Incoming! Hot Hot Heat Wave Threatens To Brutalize Power Grid
July 15, 2019, 4:09 p.m.
"Our crews are ready to respond. We are going to be prepared for this," Con Ed says. "It's going to be intense."

Brace yourselves.
Uh oh, it's about to get very hot, so hot! Hot like if you lived inside a ghost pepper; hot like if you're running on an endless stretch of scorching, sun-roasted sand without any water to soothe your blistering soles; hot enough that you may only be able to view the world through those wavy heat lines that make the heavy air look like it's melting. We have a heat wave preparing to roll in and suffocate the city, wrenching up the temps with terrifying persistence until the heat index cracks 100 on Saturday.
According to the National Weather Service, an atmospheric situation that started out hot—maybe you also opened your front door to a wall of breath-like air this morning, sputtering that it wasn't even 8 a.m. yet and what business does The Weather have, getting so fired up so early—and promises only to grow hotter. Today, we can count on temps peaking in the mid-to-high 80s, with a parallel heat index and climbing humidity. Tomorrow brings lows in the low 70s (but early in the morning, so many of you weatherheads will likely miss it), a high around 88, and humidity that crests at 66 percent. By Wednesday, that percentage will have climbed to a stifling 82 PERCENT, with the heat index clawing its way into the low 90s. After which it will stay maddeningly high for the next three days AT LEAST, making this a by-the-book heat wave, our first of sweat season. Bye bye!

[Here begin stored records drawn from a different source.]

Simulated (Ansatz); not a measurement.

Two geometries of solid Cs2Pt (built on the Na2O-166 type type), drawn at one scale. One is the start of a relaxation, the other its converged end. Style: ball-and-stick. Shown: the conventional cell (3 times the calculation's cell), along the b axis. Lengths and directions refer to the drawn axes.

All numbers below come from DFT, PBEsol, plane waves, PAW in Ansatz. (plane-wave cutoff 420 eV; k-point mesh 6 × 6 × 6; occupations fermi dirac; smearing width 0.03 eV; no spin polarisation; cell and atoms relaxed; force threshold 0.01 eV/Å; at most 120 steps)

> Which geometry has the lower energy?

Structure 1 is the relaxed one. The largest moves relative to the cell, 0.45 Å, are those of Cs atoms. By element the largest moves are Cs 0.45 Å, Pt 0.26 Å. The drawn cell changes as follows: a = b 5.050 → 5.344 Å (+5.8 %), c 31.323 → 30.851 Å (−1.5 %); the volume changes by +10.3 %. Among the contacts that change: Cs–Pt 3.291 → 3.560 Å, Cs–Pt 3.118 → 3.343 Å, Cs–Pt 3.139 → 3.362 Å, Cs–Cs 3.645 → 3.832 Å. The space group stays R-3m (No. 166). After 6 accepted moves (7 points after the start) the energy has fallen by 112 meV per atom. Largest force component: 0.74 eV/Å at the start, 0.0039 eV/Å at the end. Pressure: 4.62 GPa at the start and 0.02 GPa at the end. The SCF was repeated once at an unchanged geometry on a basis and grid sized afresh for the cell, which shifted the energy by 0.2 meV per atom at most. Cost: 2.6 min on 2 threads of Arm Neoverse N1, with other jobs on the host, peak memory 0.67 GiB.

Wednesday also introduces the potential for rain and thunderstorms, thanks to Tropical Storm Barry, which just hit Louisiana; that rain currently looks like it will hold all the way through Friday.
I imagine you will feel grateful for whatever showers are thrown your way during this time, because temps should hover mostly in the high 80s and low 90s during this stretch: The low on Thursday, for example, is a freakishly high 79 degrees, plus a punishing 86 percent humidity. The heat index could reach 102 degrees early Friday evening, and again around 4 p.m. on Saturday. Humidity might calm down somewhat as the weekend winds up, down to 42 percent (at the lowest projected level on Saturday afternoon). But for the next few days, you can count on feeling as if you were sealed inside a car in the middle of an unshaded parking lot, your skin fusing to the molten seats that have now trapped you in your metal box.
Or! You could spend your entire weekend literally in the dark, if another blackout like Saturday's leaves sweaty citizens trapped in oven-like subway situations. Con Edison suspects that this might happen, due to the fact that the sweltering masses will do their damndest to create a kind of fridge vibe inside their homes, overstraining the power grid. "We expect that there could be service outages. Those things happen during heat waves," Con Ed spokesman Mike Clendenin told Pix 11. "Our crews are ready to respond. We are going to be prepared for this. It's going to be intense."
Con Ed recommends using fans over AC units, which—while environmentally and energetically responsible—sounds comparable to trying to using an umbrella in a hurricane, in terms of efficacy. If you don't own a pet, turn off your AC and unplug your appliances when you leave the house. (If you do have a pet, sorry but it's kind to keep them cool when temps spike this high.) Clean your AC's filter now to make it more efficient, and run it on the warmest temp you can bear. Also! Close your curtains and blinds and just draw yourself a nice ice bath, because it certainly doesn't sound like we're coming out of this before next week and there will be no mercy.
Heat waves like this one can be deadly, so please avail yourself of this public cooling center finder, check on your neighbors, and commit to memory all eight of these Mickey Rourke-backed tips to Beat The Heat.